Posted on 06/17/2023 11:27:42 AM PDT by SoConPubbie
Ron DeSantis has signed a law banning automakers from selling cars direct to consumers in Florida – but it contains a carve-out that will benefit his political backer Elon Musk and his Tesla company.
House Bill 637 requires most automakers to sell to Floridians through third-party car dealers, who sometimes add exorbitant markups to vehicles’ sales tags.
Drafted by lobbyists for dealers, who have made substantial donations to DeSantis, the law could have been a big blow to Tesla owner Elon Musk, who hosted his glitchy presidential campaign launch on Twitter.
Tesla cuts out the middleman by operating its own dealerships. Forcing it to use third-party franchises would have undermined its business model.
Conveniently for Musk, however, language was added to the new law exempting automakers without existing franchise agreements from its requirements. While Tesla is the chief beneficiary of the carve-out, other upstart electric vehicle makers such as Rivian, which sells direct to customers online, could also benefit.

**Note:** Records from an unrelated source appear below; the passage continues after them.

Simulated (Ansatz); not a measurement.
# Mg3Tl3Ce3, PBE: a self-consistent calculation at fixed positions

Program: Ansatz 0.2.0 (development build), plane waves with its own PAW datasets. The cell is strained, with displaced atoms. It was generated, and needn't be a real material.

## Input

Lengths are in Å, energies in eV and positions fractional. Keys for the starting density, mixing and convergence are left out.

Most major car makers covered in the research are making cars with between 55% to 70% American content/parts. Based on publicly available info, the factors in the analysis include:
Here's the story: Cars That Are Most 'Made in America'
One weak point of this research is they don't even mention Toyota, the leading sedan manufacturer in America.
For what it's worth...
There’s a similar law in New Mexico, Tesla opened stores on Indian Reservations since they’re sovereign nations.
Tesla isn’t the only exception, as per the article, despite the headline. Other EV manufacturers are also exempt since they never had a dealer network to start with. This bill is only about the traditional car manufacturers who already have franchises in place. It’s to protect the dealerships from competing with the factories who were paid from 30k to 500k for franchise fees.
I agree with you, but there are many ways in which government may protect politically active participants in the marketplace. Some of these are professional licensing, limited liquor licenses, etc. A free market works best for the public, but I don’t expect any one politician to work miracles.
I disagree with DeSantis on this, but it’s not “corruption.” Tesla has a different business model and doesn’t use dealers.
If I were running a car company, I’d open my own dealerships.
And, while I have not owned a great many companies, I have owned an international engineering company (and seem to be in the process of starting a new one), So I’m familiar with capitalism.
Actually, that’s exactly what I am against. The reason big banks exist is because of government. It’s government picking winners, and when that occurs there’s always a loser. Take the failures of SVB, Signature and 1st Federal. The government in collaboration with the Fed socialized the bad assets of these banks and privatized the good assets. The good assets went to big banks. You and I had to pay for the bad assets.
There are many other reasons why there are substantially fewer small banks today than 40 years ago, but all of the major reasons are government laws and regulations.
Government’s involvement in capitalism should be protecting the mechanisms of markets, not protecting and regulating businesses. This is similar to protecting our individual rights. What is the greatest threat to individual rights and free markets? Government. Government is the problem.
What do I mean by government protecting the mechanisms of markets. All markets have a method to enter and exit. That’s starting a business and getting out of business, or investing in a business and selling that investment. Information, specifically the goal of perfect information, needs to be protected. The government’s role is to prosecute those that falsely represent products, but not limit information.
Since you asked me about big banks, I’ll use that as an example where government law and regulation, specifically Dodd-Frank, limit information to individual investors, while banks have more perfect information. Banks use more complete market information, which includes details of individual and small investors’ stop-loss and limit prices where small investors don’t have he same information.
That’s just one of the many ways government does not protect and promote the same information to everyone in a market. That allows big banks to grow bigger and in the process keep small individual investors down. Dodd-Frank also makes it difficult to enter trading securities as a business. That is done by requiring capital minimums. So a person who has, say $20k, is not allowed to trade multiple times per week, but he can give his $20k to a big bank and the have nearly no limits what they can do. There are also restrictions that keep small investors out of entire markets.
This crap is sold by politicians as protecting investors, but it is merely facilitating big banks getting bigger so they can give bigger donations to politicians. I don’t want to be protected. I’ll do that myself, and if I mistakes, I’ll learn from those mistakes. So the bottom line to me is government basically needs to limit barriers of entry and exit for businesses, which is basically getting out of the way. And government needs to promote perfect information. That is fighting and punishing fraud, and insuring all parties involved in business transactions have the same information about product and price is available. That extends across all products, so choices can be made between fundamentally different products.